This sucks, specifically, but with that off-off street sort of location it was sort of inevitable. :(
15
Well that just sucks. That Half Price is/was a perfect used bookstore. Large, neat, and mostly orderly, with a good mix of good condition used books and (what I assume are) overstock new books. With tons of genre fiction and graphic novels as well. I've made some fantastic discoveries there. It's not a half bad place to unload some of your stuff, too.

It was always just tucked away enough away from the main Pike/Broadway area that I wondered how much foot traffic it got. I think it could still do well with a more visible location. I really hate to think what will fill that space now. Probably just some office space for realtors or something.

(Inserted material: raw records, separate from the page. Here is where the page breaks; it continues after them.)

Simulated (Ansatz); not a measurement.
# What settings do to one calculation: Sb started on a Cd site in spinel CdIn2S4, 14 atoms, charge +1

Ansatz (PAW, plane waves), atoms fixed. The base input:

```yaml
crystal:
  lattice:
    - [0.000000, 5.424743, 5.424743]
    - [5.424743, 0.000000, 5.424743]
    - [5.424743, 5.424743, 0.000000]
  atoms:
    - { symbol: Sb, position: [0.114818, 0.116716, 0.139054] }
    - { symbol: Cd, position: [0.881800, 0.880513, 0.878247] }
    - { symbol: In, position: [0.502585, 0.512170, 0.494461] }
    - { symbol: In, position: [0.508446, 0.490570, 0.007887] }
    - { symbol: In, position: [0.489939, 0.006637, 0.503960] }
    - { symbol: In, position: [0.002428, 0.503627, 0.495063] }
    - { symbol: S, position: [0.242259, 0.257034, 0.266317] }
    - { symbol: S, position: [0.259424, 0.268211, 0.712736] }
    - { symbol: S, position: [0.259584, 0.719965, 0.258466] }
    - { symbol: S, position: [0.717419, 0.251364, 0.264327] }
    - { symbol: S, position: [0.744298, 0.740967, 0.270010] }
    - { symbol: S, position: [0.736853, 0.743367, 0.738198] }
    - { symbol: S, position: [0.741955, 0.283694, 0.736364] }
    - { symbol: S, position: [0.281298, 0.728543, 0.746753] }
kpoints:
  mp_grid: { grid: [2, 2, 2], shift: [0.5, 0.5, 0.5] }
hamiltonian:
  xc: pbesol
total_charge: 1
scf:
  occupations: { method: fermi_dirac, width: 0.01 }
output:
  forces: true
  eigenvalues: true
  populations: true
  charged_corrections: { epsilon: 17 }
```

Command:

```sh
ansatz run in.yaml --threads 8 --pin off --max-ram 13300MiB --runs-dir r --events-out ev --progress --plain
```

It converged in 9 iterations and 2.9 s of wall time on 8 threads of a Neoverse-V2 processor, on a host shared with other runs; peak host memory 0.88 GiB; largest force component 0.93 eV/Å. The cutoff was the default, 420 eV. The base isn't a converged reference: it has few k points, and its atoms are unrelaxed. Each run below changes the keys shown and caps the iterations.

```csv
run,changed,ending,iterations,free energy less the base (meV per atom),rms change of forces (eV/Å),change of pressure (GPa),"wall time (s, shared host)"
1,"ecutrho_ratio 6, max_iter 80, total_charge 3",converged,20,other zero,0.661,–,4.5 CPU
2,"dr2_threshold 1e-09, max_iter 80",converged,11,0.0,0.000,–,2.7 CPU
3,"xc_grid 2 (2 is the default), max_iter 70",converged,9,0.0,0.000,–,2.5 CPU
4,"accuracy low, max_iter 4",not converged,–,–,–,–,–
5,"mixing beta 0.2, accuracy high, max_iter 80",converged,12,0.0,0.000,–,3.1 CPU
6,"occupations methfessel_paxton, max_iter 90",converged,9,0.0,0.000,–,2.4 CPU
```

And seriously, this neighborhood needs more places to shop. All these restaurants are good and all, but there's less and less reason to walk around unless you're going out to eat or drink.
16
It seems each time I go to Capitol Hill some place that I loved and adored is gone. First the B&O and now the Half-Priced Books. Bummer
17
Isn't it interesting that of all their locations, the one that is underperforming is the Hill?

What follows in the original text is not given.